What exactly is survivorship bias?
The attached image has been “rolled out” every time the concept of survivorship bias comes up, and for good reason; it is a great example. So, I won’t stray from the norm and will retell the story of Abraham Wald.
In World War II, bullet-riddled Allied planes were returning to base after encountering enemy anti-aircraft fire. Ground crews plotted the position of the bullet holes in order to determine areas of the heaviest damage (as per the image). The thinking was that if these areas could be reinforced, the planes and pilots would have a better chance of survival.

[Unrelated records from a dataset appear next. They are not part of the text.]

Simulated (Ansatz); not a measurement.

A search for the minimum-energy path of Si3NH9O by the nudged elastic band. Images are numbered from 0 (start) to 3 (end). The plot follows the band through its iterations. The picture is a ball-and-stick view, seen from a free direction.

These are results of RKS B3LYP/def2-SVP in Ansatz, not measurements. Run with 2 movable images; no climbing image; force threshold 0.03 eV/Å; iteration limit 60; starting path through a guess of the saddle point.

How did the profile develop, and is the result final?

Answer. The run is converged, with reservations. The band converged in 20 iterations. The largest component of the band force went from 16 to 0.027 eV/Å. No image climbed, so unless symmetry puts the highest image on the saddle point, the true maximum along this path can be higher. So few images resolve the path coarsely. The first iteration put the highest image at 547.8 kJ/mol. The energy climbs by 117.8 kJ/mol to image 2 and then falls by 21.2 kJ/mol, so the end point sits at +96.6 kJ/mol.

Then along came Abraham Wald, a Hungarian mathematician, who pointed out the flaw in this thinking. Wald assumed that damage must be more uniformly distributed and that the aircraft that did return or show up in the samples were hit in the less vulnerable parts.
Wald noted that the study only considered the aircraft that had survived their missions; the bombers that had been shot down were not present for the damage assessment. The holes in the returning aircraft, then, represented areas where a bomber could take damage and still return home safely.
This concept of considering only the successful observations in the dataset while ignoring the failures is known as survivorship bias.
It occurs frequently. It is particularly prevalent in the ‘Self-Help’ section, where well-known “gurus” tell us which 7 habits we should follow to be “successful”, without researching the millions of people on the planet who also follow those habits but aren’t “successful”.
[Aside – There is a highly entertaining Mark Manson video discussing a similar theme]
Or when an eccentric billionaire tech entrepreneur, addresses a graduation ceremony and tells the graduating cohort they would have been better off not attending university or dropping out, like him and several other high-profile entrepreneurs. What the tech billionaire fails to include in his sample are the millions of non-graduates currently cleaning offices, collecting garbage, offering us fries with our meals, driving us from point A to point B, or labouring on building sites.
It is easy, and often very tempting, to find a particular trait in a small group and assume that its existence implies causality. But without widening the sample, there is very little to suggest it is true.
To go back to the Rabbi’s question, what made the debate moot? He was asking the “survivors”.